Senator John McCain, at the age of sixty-five, still has moments when he looks like a mischievous little boy who's hoping not to get nabbed for some bit of deviltry, and that was how he looked one Thursday morning in November just after he had arrived at work. This may have been because he had just flown into Washington on the early shuttle, after a gala evening in New York, where he spoke and received an award at a fund-raiser for the International Rescue Committee, spoke again at a dinner in honor of Mayor Rudy Giuliani, and then spent the night at the Waldorf-Astoria. McCain comes from the military aristocracy -- he's John Sidney McCain III, the son and grandson of admirals, third-generation Annapolis -- but New York is outside that group's ambit, so he can think of a trip there as a country boy's sojourn in the big city. It added to the little-boy feeling that McCain takes an unconcealed pleasure in being fussed over, which he had been, and in mingling with celebrities, which he had done. And that he was eating a doughnut out of a white paper bag and there was powdered sugar all over his mouth. And that he sensed a big political win coming within range -- a forbidden and therefore all the more delicious win over his own party, the Republicans, who for the past year have been his usual opponents.
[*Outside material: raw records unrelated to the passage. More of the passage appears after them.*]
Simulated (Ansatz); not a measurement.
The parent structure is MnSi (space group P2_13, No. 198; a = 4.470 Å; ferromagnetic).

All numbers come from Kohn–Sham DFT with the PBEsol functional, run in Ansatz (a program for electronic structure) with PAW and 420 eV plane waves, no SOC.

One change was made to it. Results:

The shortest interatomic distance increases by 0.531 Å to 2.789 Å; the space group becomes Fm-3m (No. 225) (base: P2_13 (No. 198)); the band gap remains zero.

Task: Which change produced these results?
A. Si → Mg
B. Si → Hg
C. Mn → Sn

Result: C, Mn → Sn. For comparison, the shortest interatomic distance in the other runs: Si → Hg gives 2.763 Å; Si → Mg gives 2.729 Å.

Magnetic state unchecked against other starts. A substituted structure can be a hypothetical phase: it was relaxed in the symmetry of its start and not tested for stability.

The issue at hand was how, in the wake of the September 11th attacks, to improve the dangerously low level of security at American airports. McCain was a principal sponsor of a bill that directed the federal government to take on the task, and which had passed in the Senate by a vote of 100-0. But the House of Representatives, which is controlled by the Republicans and is led, to all appearances, by their aggressively conservative whip, Tom DeLay, of Texas, had passed a different bill, supported by President Bush, in which security personnel at airports could continue to work for private firms. Congress was about to adjourn for Thanksgiving, and its members were terrified by the prospect of having to explain to voters at home that there would be no airport-security bill. But the two sides were far apart; a conference committee, in an atmosphere of intense pressure, was going to meet that morning. A win for McCain's side would mean that Congress had flouted the preference of a popular President in wartime.

McCain wiped off the powdered sugar with a napkin and rearranged himself into a more senatorial position. McCain's father, before he became an admiral, was a submarine commander (McCain himself was a naval aviator), and the McCain operation has something of the feeling of a submarine at sea. The staff occupies a long, narrow line of offices, each room opening into the next down a hallway, at the end of which is the hearing room of the Senate Commerce Committee, McCain's principal power base (he is the ranking Republican). The vessel seems isolated, because of McCain's opposition to his colleagues' usual way of doing business. The commanding officer is a long way from his wife and children, who live in Arizona, call in a couple of times a day, and see him on weekends. There is an intense camaraderie between McCain and his aides, forged during wartime (which is to say, the 2000 Republican Presidential-primary campaign), and they switch back and forth a lot between insouciance and discipline. McCain's own office sits roughly in the middle of the line, and his aides wander in and out all day as if it were center stage in a drawing-room comedy.

"Yesterday, we discussed making all airport security federal, and after a period of time they" -- the airports -- "could opt for private security," McCain said. "We agreed, at least in principle. It will be interesting to see what the blowback is, because the hard-line people won't like it. The White House got in a bad position on this. Norm Mineta" -- the Transportation Secretary -- "met with us and basically agreed on federalizing the employees. Then he went to the White House and was excoriated. Tom DeLay" -- never directly in view but never out of mind in McCain's office, like the enemy destroyer the sub is chasing -- "got them to agree to vigorously oppose us, to the point where they spent days in the White House bringing people in. Remarkable, in the middle of a war. They wound up buying votes. They bought the New York congressional delegation by putting in a World Trade Center liability provision. And they won in the House by four votes. There was a quote by DeLay that this was the toughest vote since impeachment. Remarkable!"

McCain interrupted himself to call out, loud enough to be heard up and down the row of offices, "Where's Buse?" Mark Buse, or "the ferret," as McCain sometimes calls him, was the Republican staff director of the Commerce Committee. Buse is as close to a downtown-looking guy as you can find in Washington -- he is clean-shaven but has two-day-stubble-length hair and sideburns and wears earth-toned suits -- and, though not yet forty, had been working for McCain for eighteen years. In McCain's office, much of every day is spent trying to thwart politicians' attempts to help interest groups by sneaking provisions into unrelated pieces of legislation -- a practice that seemed to McCain to have stepped up since September 11th. Buse was one of the lead actors in this struggle, and McCain wanted him as a witness, to make sure he was getting the details right.